GUILFORD COUNTY, N.C. (WGHP) — There might not be enough teachers and staff to educate and support children for the upcoming school year.
Triad school districts are in desperate need of educators, bus drivers and school nutrition workers. There are more than 1,594 jobs at school districts in the Triad that need to be filled quickly.
There are 676 total vacancies in Guilford County Schools, ranging from support staff to assistant principals and educators.
“That’s a lot. That’s a ton. I can’t believe there are so many openings,” said Mandi Mitchell, a mom of two.
She couldn’t believe it when FOX8 crews told her that there’s 55 elementary school teacher openings in Guilford county.
“It’s a little nerve-wracking honestly,” Mitchell said.
Her four-year-old will be going into kindergarten in the fall, but she’s thinking long-term. Mitchell is concerned with the shortage of math and science teachers across the state.

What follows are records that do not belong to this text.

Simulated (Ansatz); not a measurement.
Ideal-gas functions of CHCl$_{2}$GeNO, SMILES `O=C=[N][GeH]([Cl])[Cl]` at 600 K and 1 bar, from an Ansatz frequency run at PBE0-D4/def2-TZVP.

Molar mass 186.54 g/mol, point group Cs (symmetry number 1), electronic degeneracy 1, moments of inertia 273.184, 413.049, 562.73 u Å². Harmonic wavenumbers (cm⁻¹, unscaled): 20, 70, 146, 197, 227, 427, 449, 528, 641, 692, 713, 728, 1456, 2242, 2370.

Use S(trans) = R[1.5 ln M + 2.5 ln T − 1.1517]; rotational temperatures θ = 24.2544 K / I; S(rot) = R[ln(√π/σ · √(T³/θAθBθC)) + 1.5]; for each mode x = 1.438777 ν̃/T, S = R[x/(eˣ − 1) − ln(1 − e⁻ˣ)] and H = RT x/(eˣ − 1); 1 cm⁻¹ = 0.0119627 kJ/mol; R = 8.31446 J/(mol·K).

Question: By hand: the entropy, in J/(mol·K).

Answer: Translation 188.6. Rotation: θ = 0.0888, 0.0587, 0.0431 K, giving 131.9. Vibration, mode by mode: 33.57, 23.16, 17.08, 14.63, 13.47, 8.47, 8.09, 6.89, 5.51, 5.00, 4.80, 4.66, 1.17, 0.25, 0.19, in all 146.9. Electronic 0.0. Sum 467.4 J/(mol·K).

“So all of the STEM stuff that everyone is trying to push, and that we’re trying to get more and more into, is where it’s falling? It’s awful,” she said.
It’s a worry shared by Guilford County Schools Superintendent Dr. Sharon Contreras.
“We need to see more STEM [teachers] if our students are going to be ready for jobs in the future,” she explained.
Education leaders across the Piedmont Triad are all worried.
Thomasville City Schools has nine posted positions, mostly for elementary and exceptional children’s educators.
Randolph County Schools has 139 open positions, including approximately 30 teachers.
Out of the 676 Guilford County Schools vacancies, 78 jobs are for classroom support or assistance, 10 high are for school English teachers, 11 are for high school math teachers and 14 are for high school science teachers.
Winston-Salem Forsyth County Schools has 379 jobs posted. 21 of them are for math teachers, 20 are for science teachers and 34 are for exceptional children teachers.
Alamance-Burlington Schools have 217 open jobs. 145 are for educators who do require a license, including 15 math teachers and 10 science teachers, and 52 are for exceptional children/behavior support educators.
Guilford County Schools officials are now trying to get creative.
“[We are] offering significant bonuses to those who are willing to…come to teaching as well as those who had success teaching across the state or who are retiring from other states, who might want to come here and…give us another 5 years,” Contreras said.
Leaders are also considering working with local universities to get some of their STEM-based faculty to work with the public school system.
“Then we have very highly credentialed science and math folks teaching our students,” Contreras said.
It’s a start, but it won’t solve the problem.
“I’m unsure in about 5 to 10 years without some sort of federal strategy or state strategy,” Contreras said.
“[Teachers] are molding the minds of the future. They’re helping all of our children learn and grow and become the future,” Mitchel saidl. “I wish more people could grasp the enormity of their role in children’s lives.”
Guilford County commissioners also recently passed a budget that allows for pay bumps for educators and staff.
The first pay increase will start in August, and the hope is that the more competitive pay will attract more teachers.
There are two virtual job fairs on Tuesday, June 22 and Wednesday, June 23 for 18 local school districts.